Early in a day, the sound of birdsong heralds a certain peace and calm. A pastoral scene arises, you can imagine a freshness in the air, yellow sunshine colouring the world, perhaps an occasional cool gentle breeze rustling leaves and whispering promises.
That sound of birdsong can inspire such images and ideas. While they may not be new images and ideas, thinking about them is a creative act, bringing them to the forefront of our thoughts. Likewise, today's readings are meant to inspire us, to fill us with a particular urge.
First we hear of Ezra preaching the way of God's salvation to the people. Not only proclaiming the Word of God, but also explaining and expounding it for the people so that they can understand it. This is similar to the proclamation of the Word of God, and the homily that follows in the Liturgy of the Word.
Similarly, Luke intends not just to present a record of events in his Gospel, but also to reveal certain aspects of those events, "so that you may realise the certainty of the teachings you have received."
What follows then can be described as Jesus' words of inspiration for his listeners, in order that they know what to know of him, to expect from him, and thus to know how to respond in kind. If you have any doubt about what that response was, look at the Responsorial Psalm. Be refreshed! Rejoice! Be enlightened! Always be mindful of God, for it is good and right to do so!
Today, the synodal process Pope Francis has committed us to is but an inspirative call for us to listen to the Holy Spirit through the lens of our individual lived experiences. I rarely use the word "individual" because it presumes a sense of isolation. Being human implies imperfection. We are never perfect in the ways we act, think or communicate with each other. Hence, our understanding of each other is imperfect — and in a way, what we experience is truly our own individual experience, with a sense of isolation, even though you might have experienced it in a group.
As Christians who have heard the Word of God, Paul understands such individualism, and redeems it by his analogy of all Christians being individual parts of the body of Christ. Though we are individuals with our own part in life, Christ unites us all, not leaving us alone and isolated, directing us, guiding us.
Sometimes, we fail to understand what is going on, simply because we have not listened to each other. Such a failure causes chaos. Imagine if the feet did not realise that the hands was about to reach for a glass of water, and decides to walk away. As the shepherd guiding his flock, Pope Francis realises this as he commits us to the synodal process.
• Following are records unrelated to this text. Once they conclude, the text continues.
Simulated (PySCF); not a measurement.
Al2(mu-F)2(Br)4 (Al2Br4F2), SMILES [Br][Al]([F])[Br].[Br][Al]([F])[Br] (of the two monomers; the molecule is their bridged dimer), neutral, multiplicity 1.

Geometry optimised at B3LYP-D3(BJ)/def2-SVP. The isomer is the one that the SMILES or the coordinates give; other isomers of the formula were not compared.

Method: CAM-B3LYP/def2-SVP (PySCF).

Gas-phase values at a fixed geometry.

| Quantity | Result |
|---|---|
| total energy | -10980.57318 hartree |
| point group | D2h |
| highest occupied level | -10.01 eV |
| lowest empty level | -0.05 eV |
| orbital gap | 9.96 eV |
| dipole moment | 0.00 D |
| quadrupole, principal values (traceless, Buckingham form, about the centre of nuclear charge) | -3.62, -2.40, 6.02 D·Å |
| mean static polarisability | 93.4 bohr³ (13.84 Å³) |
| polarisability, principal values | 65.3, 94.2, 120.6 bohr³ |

Is the synodal process a town hall meeting where people just express their opinions and observations? No, it is a call to be inspired by the Holy Spirit, to listen to God, and urges you to share with others. It is a process of discernment. As individuals we don't have a perfect means to move together, unless through the intercession of the perfect one, God himself, through the Holy Spirit.
Let today's readings be an inspiration to you. Dream a little. "Today this Scripture is fulfilled in your hearing." What does this urge you to do? Bring it up with Jesus, listen to him, and may you be inspired to live as Christians in a church journeying together for our mutual salvation.